CARLYLE, Ill. — The Southern International Harvester Collectors Chapter 32 had its second annual show in this southern Illinois community earlier this month. While this area of Illinois gets fishing and boating activity, there are few toy shows.

“The Southern IHC Chapter 32 Club felt there was a void in this area,” said Larry Kauffman, a member and one of the founders of the Southern Chapter.

“Several members are in the toy hobby and have an active interest,” Kauffman said, explaining that members joined together to organize a show to share their interests and create an opportunity for the club to make extra money. “Last year we made about $1,500. If we can make about $1,000, then this is a good thing.”

Vendor and toy collector Abe Debatin was one of the show’s founders. Debatin and his wife, Judy, have been involved with toy shows for almost two decades. The two were among the founders of the Land of Lincoln Toy Show in Carlinville, Ill.

“Rick Garner wanted to have a show,” Debatin said of the Carlyle event. “Along with Rick, the four of us, my wife Judy and I and Albert and Carol Wells got this going. We found this location, and we have been very happy here.”

The show seems to be a hit, so far, Judy Debatin said.

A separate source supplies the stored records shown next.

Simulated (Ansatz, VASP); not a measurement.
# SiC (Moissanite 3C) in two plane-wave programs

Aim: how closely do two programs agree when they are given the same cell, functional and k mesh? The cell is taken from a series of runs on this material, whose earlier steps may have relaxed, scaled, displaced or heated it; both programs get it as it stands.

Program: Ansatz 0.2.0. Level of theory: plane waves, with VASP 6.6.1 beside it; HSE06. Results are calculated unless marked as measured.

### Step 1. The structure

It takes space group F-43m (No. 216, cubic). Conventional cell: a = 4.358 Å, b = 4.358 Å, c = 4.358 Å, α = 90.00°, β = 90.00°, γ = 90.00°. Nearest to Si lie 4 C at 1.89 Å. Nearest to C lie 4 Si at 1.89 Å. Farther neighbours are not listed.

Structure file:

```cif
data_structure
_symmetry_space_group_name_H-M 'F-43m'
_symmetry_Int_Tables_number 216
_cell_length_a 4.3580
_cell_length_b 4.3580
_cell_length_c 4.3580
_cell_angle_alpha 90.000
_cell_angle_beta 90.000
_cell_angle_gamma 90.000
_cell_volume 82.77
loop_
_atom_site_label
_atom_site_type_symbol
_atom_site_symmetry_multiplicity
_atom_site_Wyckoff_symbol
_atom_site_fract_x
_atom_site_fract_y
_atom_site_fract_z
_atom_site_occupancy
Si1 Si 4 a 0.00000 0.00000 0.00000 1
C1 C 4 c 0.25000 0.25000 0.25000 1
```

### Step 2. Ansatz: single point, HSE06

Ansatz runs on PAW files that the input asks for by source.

“This year we have 60, eight-foot tables, and 15 dealers selling a variety of items from farm toys, NASCAR, literature, trucks, Country Cousins collectibles to customized toys,” she said.

Danny Angotti, from the Boot Hill area of Missouri, offered customized 1/64th-scale toys. Angotti said farm toys are a family business for him.

“My dad, Thad Angotti, is 88 years old,” he said. “He recently had a stroke, but he comes out and makes the frames, and he also makes the cotton trailers as well. My wife, Charlotte, handles selling the package items. Our son, Jeremy, helps when he comes home (he works for an ag distributor in Tennessee), and our daughter, Danyella, does the bookwork out of where she lives in Ohio. She is married and just had a little girl.”

Angotti’s Farm Toys got started by putting rubber tires on tractors, then chemical trucks.

“Then we changed and went to tractor and cotton trailers,” he said. “This is our 18th year of going to toy shows, and we have been selling since 1990.”

Debatin assessed the trends in the toy-collecting hobby during the show.

“A lot of the new items are selling very good,” he said. “These are toys prior to 1970 and on back. The younger ones are growing up with these but don’t have knowledge of the older toys. We are also seeing a lot of trucks selling as well.”

As for what is not as hot he added, “the older toys are slowing down. Toy show attendance has been slowing because of the Internet, which is hurting a lot of this.”

Debatin said he will be back next year. The tentative date is the first week in January.

Published in the January 18, 2006 issue of Farm World.